Radicals find place in 'mainstream'
Pakistani cleric Hafiz Saeed is one of the United States' most-wanted terrorist suspects, accused over the 2008 Mumbai attacks that killed 166 people. At home, his charities are banned, as is a new Islamist political party launched by his followers.
None of that has stopped Saeed from hitting the campaign trail for Pakistan's July 25 general election, denouncing the outgoing government as "traitors" and whipping up support for the more than 200 candidates he backs.
"The politics of the American servants is coming to an end!" Saeed thundered at a rally this month in the eastern city of Lahore, where supporters showered him with rose petals.
The main race in Wednesday's vote is between the party of now-jailed former Prime Minister Nawaz Sharif and the party of former cricket star Imran Khan, perceived as the favourite of the powerful military.
But a bumper crop of ultra-Islamist groups are also contesting the poll, with the potential to reshape the political landscape of the nuclear-armed Muslim country of 208 million people with anti-Western rhetoric and calls for ever-stricter interpretation of sharia, or Islamic law.

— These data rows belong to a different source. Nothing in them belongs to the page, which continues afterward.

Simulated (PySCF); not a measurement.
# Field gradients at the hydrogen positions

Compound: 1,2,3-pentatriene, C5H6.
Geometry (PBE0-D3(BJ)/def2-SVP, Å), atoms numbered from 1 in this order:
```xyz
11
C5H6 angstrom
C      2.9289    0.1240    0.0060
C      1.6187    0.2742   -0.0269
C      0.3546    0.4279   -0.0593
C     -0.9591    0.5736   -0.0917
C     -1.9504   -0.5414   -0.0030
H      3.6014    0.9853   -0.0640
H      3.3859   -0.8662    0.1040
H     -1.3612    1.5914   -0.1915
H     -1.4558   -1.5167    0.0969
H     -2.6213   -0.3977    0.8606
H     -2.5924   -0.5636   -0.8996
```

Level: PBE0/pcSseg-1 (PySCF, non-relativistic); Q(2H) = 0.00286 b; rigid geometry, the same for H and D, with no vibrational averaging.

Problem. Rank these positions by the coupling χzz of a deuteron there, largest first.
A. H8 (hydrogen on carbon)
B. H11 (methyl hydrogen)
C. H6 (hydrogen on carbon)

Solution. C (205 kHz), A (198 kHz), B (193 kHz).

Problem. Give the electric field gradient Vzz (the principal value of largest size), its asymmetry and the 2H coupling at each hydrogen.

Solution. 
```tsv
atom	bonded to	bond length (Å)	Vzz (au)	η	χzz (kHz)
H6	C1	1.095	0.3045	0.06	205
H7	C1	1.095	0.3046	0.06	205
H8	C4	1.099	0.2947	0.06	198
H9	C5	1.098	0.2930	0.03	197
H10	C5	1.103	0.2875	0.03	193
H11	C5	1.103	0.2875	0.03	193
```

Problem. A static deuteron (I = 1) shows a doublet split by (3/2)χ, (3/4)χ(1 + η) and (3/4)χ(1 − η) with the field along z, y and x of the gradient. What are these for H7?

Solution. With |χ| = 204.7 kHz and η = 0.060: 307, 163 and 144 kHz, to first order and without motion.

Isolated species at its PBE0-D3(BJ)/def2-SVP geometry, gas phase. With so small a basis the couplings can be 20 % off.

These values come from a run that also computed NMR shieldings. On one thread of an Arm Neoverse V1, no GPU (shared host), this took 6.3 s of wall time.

The proliferation of religious parties appears to be a fulfilment of a proposal made by Pakistan's military to "mainstream" armed Islamists and other extremists into politics, though the parties and the army deny any links.
"The ostensible attempt to mainstream the religious right-wing is not making these parties take relatively moderate positions," said Saroop Ijaz, a lawyer for Human Rights Watch. "But rather, it's radicalising the mainstream."
Religious parties - some new, others established - are fielding more than 1,500 candidates for national and provincial assemblies, compared with a few hundred in 2013.
While Pakistan has always had Islamist parties, the new entries are notable for their alleged links to militants and their rhetorical attacks on mainstream politicians' piety or patriotism. Pakistan's three main parties all stress devotion to Islam, but the new religious parties portray them – especially the PML-N - as leading Pakistan down a Western-inspired path away from the country's Islamic values.
One new party, Tehreek-e-Labaik Pakistan, campaigns under the rallying cry "death to blasphemers" and is fielding 566 candidates. In May, a man police identified as a Labaik supporter shot and wounded then-Interior Minister Ahsan Iqbal as he left a meeting. He told interrogators Iqbal had to die because he was a blasphemer.
While Tehreek-e-Labaik is a legally registered party, other movements fielding candidates are officially banned in Pakistan but have bypassed the legal restrictions.
Pakistan's Election Commission this year rejected Saeed's Islamic charity's application to register a political party, the Milli Muslim League, but the group later registered candidates under the name of an existing party, Allahu Akbar Tehreek, which now campaigns with Saeed's image on its posters.
Another party, the Sunni extremist Ahl-e-Sunnat Wal Jamaat (ASWJ), is also fielding dozens of candidates under a different name, even though it is banned as the political wing of Lashkar-e-Jhangvi (LeJ), which has killed hundreds of minority Shia Muslims. The party denies links with LeJ.
A military spokesman declined to comment on religious parties. The army denies interfering in politics.
However, the military did propose "mainstreaming" militant-linked groups into politics in a 2016 National Security meeting, military and government sources have told Reuters. The plan was pitched as a way to reduce violence and extremism.
Analysts say even with the increase in candidates, Islamists are unlikely to win more than a dozen or so seats in parliament.
But that might not be the point. Pakistani author and analyst Ayesha Siddiqa, a longtime critic of the military, believes the army, tired of civilian governments challenging its grip on foreign policy and large chunks of the economy, is seeking to weaken mainstream parties.
“The military wants to alter, engineer the national discourse," Siddiqa said. "They want to build a new nationalism. They want a new identity, and that is Islamic identity."